RHB Research

KKB Engineering - Getting a Piece Of O&G Action

kiasutrader
Publish date: Tue, 26 Mar 2013, 09:50 AM

 

KKB Engineering (KKB) announced on Bursa Malaysia yesterday that its associated company, Oceanmight SB (OMSB), has received Petronas’ approved supplier licence under the category “OFFSHORE FACILITIES CONST-MAJOR ONSHORE FABRICATION” (Supplier Code: SO2020100. This is subject to the terms and conditions to stipulated by the licence, which is valid for three years up to 2016.

Big step into O&G sector. Although the announcement did not disclose many details, qualifying as as one of Petronas’ licensed suppliers is a big step forward for KKB’s O&G ambitions. We learnt that a company with a valid licence is allowed to supply goods/services to the upstream O&G sector in Malaysia as well as serve the national oil corporation’s downstream needs, including maritime activities. Examples of Petronas-licensed companies are PCSB, MISC and other Petronas subsidiaries and associates. In contrast, a company with a valid registration (instead of licence) is only allowed to supply goods/services to Petronas’ downstream activities (excluding upstream) as well as maritime activities.

OVERWEIGHT on O&G sector. Our research house has an OVERWEIGHT recommendation on the O&G sector. We believe that 2013 will be a bright year for Malaysia’s oil & gas industry as jobs visibility improves. We expect Petronas to spend an average RM60bn per year in the next four years in order to meet its RM300bn five-year capex plan, on which the oil corporation spent RM63.4bn in 2012. As this high capex injection from Petronas will charge up the local O&G sector, we are positive on KKB’s upcoming involved in the lucrative O&G sector.

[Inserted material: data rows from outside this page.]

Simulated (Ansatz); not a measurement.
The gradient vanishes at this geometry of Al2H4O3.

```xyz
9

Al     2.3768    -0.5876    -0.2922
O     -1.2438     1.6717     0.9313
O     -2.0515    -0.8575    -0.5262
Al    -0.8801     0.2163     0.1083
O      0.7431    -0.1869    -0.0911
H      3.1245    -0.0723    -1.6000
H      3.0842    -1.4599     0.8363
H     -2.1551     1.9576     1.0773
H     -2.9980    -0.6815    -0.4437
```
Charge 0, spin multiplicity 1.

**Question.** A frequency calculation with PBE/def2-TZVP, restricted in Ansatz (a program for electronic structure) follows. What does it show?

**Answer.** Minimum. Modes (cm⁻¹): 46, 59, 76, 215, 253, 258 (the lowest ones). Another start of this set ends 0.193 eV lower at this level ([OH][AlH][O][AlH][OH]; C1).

Reiterate BUY, with RM1.75 FV. We are positive on KKB due to: (i) the company’s strong presence in Sarawak, which will allow it to ride on the rising wave created by SCORE’s development, (ii) its sizeable secured contracts amounting to RM375.5m which will propel the company’s earnings momentum in FY13F. In fact, this latest announcement will only brighten KKB’s outlook further. Nevertheless, since the announcement did not contain many details, we prefer to keep our valuation unchanged for now, with our FV remaining at RM1.75. that said, any further participation in the O&G sector may represent a rerating catalyst for KKB Engineering. Maintain BUY.